In Executing Your Strategy, Mark Morgan, Raymond Levitt, and William Malek present six imperatives that enable you to do the right strategic projects--and do those projects right. And it is no accident that the six imperatives combine to create the acronym INVEST:

Ideation: Clarify and communicate Purpose, Identity and Long Range Intention

Nature: Develop alignment between Strategy, Structure and Culture based on Ideation

Vision: Create clear Goals and Metrics aligned to Strategy and guided by Ideation

Engagement: Do the right projects based on the Strategy through Portfolio management

Synthesis: Do Projects and Programs right, in alignment with Portfolio

Transition: Move the Project and Program outputs into Operations where benefit is realized

Full of intriguing company examples and practical advice, this crucial new resource shows you how to make strategy happen in your organization



Customer Reviews:   Read 10 more reviews...

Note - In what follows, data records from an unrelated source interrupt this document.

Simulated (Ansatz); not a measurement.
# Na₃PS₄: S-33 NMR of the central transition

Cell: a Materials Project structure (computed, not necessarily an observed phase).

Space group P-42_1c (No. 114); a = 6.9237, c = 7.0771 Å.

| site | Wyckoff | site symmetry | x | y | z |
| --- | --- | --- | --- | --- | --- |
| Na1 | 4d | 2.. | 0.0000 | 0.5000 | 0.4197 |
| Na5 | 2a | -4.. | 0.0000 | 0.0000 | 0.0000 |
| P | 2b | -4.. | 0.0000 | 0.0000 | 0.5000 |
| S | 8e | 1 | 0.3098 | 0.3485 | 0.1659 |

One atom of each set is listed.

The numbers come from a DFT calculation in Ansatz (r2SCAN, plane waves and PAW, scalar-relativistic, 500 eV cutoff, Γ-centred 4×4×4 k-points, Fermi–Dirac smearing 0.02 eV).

1 out of 5 stars Terrible!   July 12, 2008
 3 out of 5 found this review helpful

It's hard to get positive about a management book that begins with a ridiculous quote: "There may be a thousand little choices in a day. All of them count." Ever hear of Pareto's Law?

The first paragraph then tells us that "The spectacular flameouts of Carly Fiorina at HP, John Akers at IBM, John Sculley at Apple, and Pehr Gyllenhammar at Volvo are merely a few high-profile examples among thousands of CEOs whose strategies fail every year because of poor execution."

But it's just not true. Gyllenhammar failed because his strategy (make factory jobs less repetitious, and more interesting) created higher costs and lower quality - especially vs. the Toyota Production System. Carly Fiorina failed partly because of her abrasive personality, poor focus (her management meetings were dreaded), and lack of a quantitative approach, but mostly because her focus on creating a single sales force created poor performance, reduced accountability, and high costs; similarly, keeping the PC and printer units together allowed the latter to cover up the former's weaknesses. John Akers made three enormous strategic errors - failing to see the future in manufacturing PCs (allowing Intel to create a commodity market that IBM was unable to add significant value to), allowing Microsoft to take over the market for PC software, and not moving to solidify IBM as an overall problem-solver instead of hardware seller. Finally, John Sculley wanted to destroy Apple's competitive advantage (its easier-to-use software and uniqueness) and become a commodity PC producer selling to large corporations.

Summarizing, "Executing Strategy" makes two unrecoverable blunders in the first half-page, goes on to conclude that "something like 90% of companies consistently fail to execute strategies effectively," and then focuses the next 260 pages on good execution (extremely likely, given its flaunting of Pareto's insights) of what are highly likely to be flawed strategies.

Readers would be much better served reading material that guides deciding what business their company is in (Drucker), determining the relative roles of low costs and high quality, fast new product development (possibly each has a role in differing areas of the company), fast operational change, and how to establish a sustainable competitive advantage.



3 out of 5 stars Nice addition to the business literature   June 24, 2008
 1 out of 1 found this review helpful

Strategy Execution seems to be the new buzz in making businesses work better. This is good. All that closer to an holistic view of how it all works together seems to be, at least in part, the holy grail of business performance nirvana.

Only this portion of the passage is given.